Thanks to a $10,000 grant to Logan CDC from WalMart, the Logan Parklet has returned to the street in front of the Logan Branch Library on Wagner Avenue and Old York Road.
The grant covers costs for the parklet’s installation, deconstruction in November, plantings, insurance, new hardware, and some programming.
Since Logan CDC launched its parklet in early September, its season was brief, but Logan CDC’s Tya Winn said they learned a lot in a short time and that there are high hopes for this year’s Logan Parklet season. Chief among the lessons: Programming is key to their parklet’s success.
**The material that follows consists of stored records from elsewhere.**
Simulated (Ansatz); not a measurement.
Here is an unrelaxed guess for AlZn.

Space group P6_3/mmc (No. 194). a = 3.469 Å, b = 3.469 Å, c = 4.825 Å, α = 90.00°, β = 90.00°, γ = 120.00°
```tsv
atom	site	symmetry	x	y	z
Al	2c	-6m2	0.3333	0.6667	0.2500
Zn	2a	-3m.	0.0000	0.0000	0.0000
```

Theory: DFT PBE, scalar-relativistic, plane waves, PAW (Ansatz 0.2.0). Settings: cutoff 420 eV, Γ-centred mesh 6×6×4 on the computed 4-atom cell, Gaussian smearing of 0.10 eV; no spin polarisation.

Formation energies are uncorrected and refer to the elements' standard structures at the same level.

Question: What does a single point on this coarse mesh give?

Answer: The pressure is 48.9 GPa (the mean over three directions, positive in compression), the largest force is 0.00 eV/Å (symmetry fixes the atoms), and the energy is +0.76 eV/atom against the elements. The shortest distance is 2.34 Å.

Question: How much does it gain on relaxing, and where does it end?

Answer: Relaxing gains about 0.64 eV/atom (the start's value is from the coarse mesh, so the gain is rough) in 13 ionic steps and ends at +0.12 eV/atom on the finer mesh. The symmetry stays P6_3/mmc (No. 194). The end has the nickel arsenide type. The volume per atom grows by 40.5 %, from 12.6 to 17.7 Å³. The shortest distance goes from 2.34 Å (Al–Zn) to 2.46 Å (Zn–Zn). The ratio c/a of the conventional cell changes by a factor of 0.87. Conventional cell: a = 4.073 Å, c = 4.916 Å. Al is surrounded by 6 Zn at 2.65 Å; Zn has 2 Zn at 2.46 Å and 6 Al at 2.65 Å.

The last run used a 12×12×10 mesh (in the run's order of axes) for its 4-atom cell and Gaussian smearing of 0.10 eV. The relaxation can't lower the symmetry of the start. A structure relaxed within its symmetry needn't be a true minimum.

The Logan Parklet is unique in that it is on a primarily residential block, outside of a library. Because the library is closed on weekends (and closes at 5pm three days per week) the parklet’s foot traffic is different than one outside a café in University City, for example.
“We had the most success…when we’re actively advertising and sending people to it,” Winn said. Additionally, events were the best form of neighbor outreach because they offered an opportunity for passers by to ask questions about this new, and a bit mysterious, feature of the streetscape.
“I’ll see people walking on the sidewalk and they want to sit down or step on it and they’re not sure. They think that it belongs to somebody,” Winn said.
Neighbors are still very much learning how to use the parklet, Winn acknowledged, but there is a lot of interest among community groups interested in hosting events there.
“This year there’s many more voices,” Winn said of the parklet’s programming. Already Logan CDC has a busy calendar of events (with plenty of unstructured time for casual users to enjoy the seating areas).
This year’s programming is being informed by increased involvement by library staff, as well as a parklet planning committee comprised of community leaders, representatives from neighborhood organizations, and residents who have a lot of new ideas for the space too.
Library staff is actively planning uses and events for the parklet, from “boredom busters” afternoon programs for teens, sidewalk chalk story time on Fridays, and a morning reading circle for young children. And on Tuesday and Thursday evenings the library stays open until 8pm, and “Late night at the library” programs, like chess and drawing, will make use of the parklet as well.
Last year Logan CDC’s four movie nights were by far the best-attended events at the parklet, so there are 12 Friday night movies scheduled for this summer.
Beyond creating an active new public space for the neighborhood, Winn notes, evening programming at the parklet may also have helped decrease quality of life crimes. Because the Library is closed on weekends and only open late two nights per week, the property had dark spots that attracted negative elements. But Winn has heard that once more evening uses were planned those negative activities started to disappear.